A puck is moving on an air hockey table. Relative to an x, y coordinate system at time t = 0 s, the x components of the puck's initial velocity and acceleration are v0x = +5.3 m/s and ax = +2.6 m/s2. The y components of the puck's initial velocity and acceleration are v0y = +6.2 m/s and ay = -3.3 m/s2. Find (a) the magnitude v and (b) the direction θ of the puck's velocity at a time of t = 0.50 s. Specify the direction relative to the +x axis.

To find the magnitude and direction of the puck's velocity at a time of t = 0.50 s, we can use the equations of motion. We'll break down the puck's velocity into its x and y components, and then calculate the magnitude and direction based on these components.

Step 1: Calculate the x component of the velocity at t = 0.50 s:
The x component of the initial velocity, v0x = +5.3 m/s.
The acceleration in the x direction, ax = +2.6 m/s^2.
The time, t = 0.50 s.

Using the equation of motion for the x component of velocity:
vx = v0x + ax * t

Substituting the values, we have:
vx = 5.3 m/s + 2.6 m/s^2 * 0.50 s
= 5.3 m/s + 1.3 m/s
= 6.6 m/s

Therefore, the x component of the velocity at t = 0.50 s is 6.6 m/s.

Step 2: Calculate the y component of the velocity at t = 0.50 s:
The y component of the initial velocity, v0y = +6.2 m/s.
The acceleration in the y direction, ay = -3.3 m/s^2.
The time, t = 0.50 s.

Using the equation of motion for the y component of velocity:
vy = v0y + ay * t

Substituting the values, we have:
vy = 6.2 m/s + (-3.3 m/s^2) * 0.50 s
= 6.2 m/s + (-1.65 m/s)
= 4.55 m/s

Therefore, the y component of the velocity at t = 0.50 s is 4.55 m/s.

Step 3: Calculate the magnitude of the velocity at t = 0.50 s:
The magnitude of the velocity, v, can be found using the Pythagorean theorem:
v = sqrt(vx^2 + vy^2)

Substituting the values, we have:
v = sqrt((6.6 m/s)^2 + (4.55 m/s)^2)
≈ sqrt(43.56 m^2/s^2 + 20.70 m^2/s^2)
≈ sqrt(64.26 m^2/s^2)
≈ 8.02 m/s

Therefore, the magnitude of the puck's velocity at t = 0.50 s is approximately 8.02 m/s.

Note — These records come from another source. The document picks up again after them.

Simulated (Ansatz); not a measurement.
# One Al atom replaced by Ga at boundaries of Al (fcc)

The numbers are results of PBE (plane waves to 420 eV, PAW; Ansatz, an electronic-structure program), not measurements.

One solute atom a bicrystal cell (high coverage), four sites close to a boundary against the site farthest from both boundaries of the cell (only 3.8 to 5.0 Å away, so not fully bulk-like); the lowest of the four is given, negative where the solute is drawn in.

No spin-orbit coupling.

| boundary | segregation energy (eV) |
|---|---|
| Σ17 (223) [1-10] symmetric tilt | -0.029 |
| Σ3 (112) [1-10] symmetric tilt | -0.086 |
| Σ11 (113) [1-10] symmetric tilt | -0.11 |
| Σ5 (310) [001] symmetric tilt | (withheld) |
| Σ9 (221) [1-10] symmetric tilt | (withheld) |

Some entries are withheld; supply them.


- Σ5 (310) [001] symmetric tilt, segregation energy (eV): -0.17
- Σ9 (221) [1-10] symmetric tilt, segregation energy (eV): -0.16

Step 4: Calculate the direction of the velocity at t = 0.50 s:
The direction of the velocity is given by the angle θ relative to the +x axis. We can use trigonometry to find this angle.

Using the equation:
θ = arctan(vy / vx)

Substituting the values, we have:
θ = arctan(4.55 m/s / 6.6 m/s)
= arctan(0.690)
≈ 34.35°

Therefore, the direction of the puck's velocity at t = 0.50 s, relative to the +x axis, is approximately 34.35°.